Explore our Yorkshire parish records now
The first phase of this landmark project, released today, includes nearly a million parish records from North Yorkshire County Record Office, Doncaster Archives and Local Studies, East Riding Archives and Local Studies Service, Teesside Archives and Sheffield Archives and Local Studies, as well as over 3 million parish records and Bishop’s Transcripts from the Borthwick Institute for Archives (University of York), which cover the whole of Yorkshire including West Yorkshire. Further Yorkshire parish records will be released in 2015.
As the provenances of the records are defined by historical, rather than modern boundaries, areas now outside of today’s Yorkshire are also covered, such as County Durham. On completion this will be the most comprehensive online repository of Yorkshire family history records anywhere in the world.

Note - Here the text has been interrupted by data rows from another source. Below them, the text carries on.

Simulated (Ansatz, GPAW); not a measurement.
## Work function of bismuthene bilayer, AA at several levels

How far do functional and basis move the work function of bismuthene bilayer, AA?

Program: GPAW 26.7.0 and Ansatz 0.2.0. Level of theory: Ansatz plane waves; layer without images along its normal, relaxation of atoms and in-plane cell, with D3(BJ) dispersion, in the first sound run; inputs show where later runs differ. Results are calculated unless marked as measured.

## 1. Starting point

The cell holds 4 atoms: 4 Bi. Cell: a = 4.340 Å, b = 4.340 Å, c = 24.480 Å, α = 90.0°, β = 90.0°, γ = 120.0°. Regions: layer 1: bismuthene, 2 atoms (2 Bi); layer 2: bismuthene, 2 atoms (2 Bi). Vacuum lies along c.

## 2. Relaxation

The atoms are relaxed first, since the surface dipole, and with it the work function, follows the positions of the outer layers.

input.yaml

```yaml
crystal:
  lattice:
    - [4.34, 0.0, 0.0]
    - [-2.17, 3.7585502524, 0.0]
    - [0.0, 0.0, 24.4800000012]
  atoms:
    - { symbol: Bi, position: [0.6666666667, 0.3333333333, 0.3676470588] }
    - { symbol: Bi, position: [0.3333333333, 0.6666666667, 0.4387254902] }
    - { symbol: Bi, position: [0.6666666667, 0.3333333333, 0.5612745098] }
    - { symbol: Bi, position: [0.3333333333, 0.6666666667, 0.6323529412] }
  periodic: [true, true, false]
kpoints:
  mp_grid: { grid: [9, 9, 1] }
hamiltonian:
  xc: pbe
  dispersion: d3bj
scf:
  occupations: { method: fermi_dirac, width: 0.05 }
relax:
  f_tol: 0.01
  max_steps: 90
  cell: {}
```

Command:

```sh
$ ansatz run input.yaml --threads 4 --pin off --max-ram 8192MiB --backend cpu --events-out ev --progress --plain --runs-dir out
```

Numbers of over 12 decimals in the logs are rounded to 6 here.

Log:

Covering a wide area and timeframe, many of Yorkshire’s most famous sons and daughters can be found in the records. Poet William Wordsworth married his childhood friend Mary Hutchinsonin the parish of Brompton on 4 October 1802. The marriage register now online at Findmypast shows both their signatures.
Cricketer and founder of Lord’s Cricket Club Thomas Lord’s baptism on 29 December 1755 appears in the baptism register for Thirsk. The baptism of abolitionist William Wilberforce, who was responsible for ending slavery in the British Empire, appears in the register for Holy Trinity Church in Kingston upon Hull on 21 September 1759.
Findmypast’s Yorkshire Collection also reveals fascinating details of the county’s social history. For example, the burial registers give evidence of the scale of the 1832 cholera epidemic, in which 55,000 people in the UK died, and also details of the deaths of soldiers in the 1645 Civil War.
A mention of the baptism of Thomas Pompey, a youth about 14 years of age and a native of Guinea in Africa, in the Harthill records of 1725 suggests that even back in the 18th century, Yorkshire was the kind of place visitors would want to stay.
Everyday tragedies are captured in the records. For example, over centuries when childbirth was dangerous and miscarriages common, there are instances of children’s first names being recorded as ‘Stillborn’ (Stillborn Sutton and Stillborn Bartendale in the Thorpe Bassett baptisms, for example).
These church records also provide some unexpected insights into events in Yorkshire’s colourful history. The parish burial register for Kirby Wiske records that on 7 July 1791, Richard Sturdy, John Cartman and Rich’d Sturdy were “poisoned by neglect of a servant girl in making a pudding”.
The burial register for Birkin records the death of Richard Darley, struck dead by lightning at the age of 25 on 5 June 1836, while the burial register for Thirsk includes Thomas Lee, son of a shoemaker, whose death on 27th May 1789 aged 13 appears alongside the explanation “Died with drinking Gin.”
A quick look through Findmypast’s Yorkshire Collection reveals some extraordinary names. Mary Christmas was buried in Hutton Cranswick in 1689, while Fortune Chimney was laid to rest in Hornsea St Nicholas in 1727. The marriage register of Bramham records the 1837 marriage of Robert Duck to Catherine Peacock.
Chris Webb of the Yorkshire Digitisation Consortium commented on today's announcement: “We are delighted that Findmypast have worked with the Yorkshire Digitisation Consortium in an innovative partnership to make these unique records for a uniquely important (and beautiful) part of the country available in this way. Every release of digital records is an event, but this one, covering about 10% of the English and Welsh historic population, really is important.”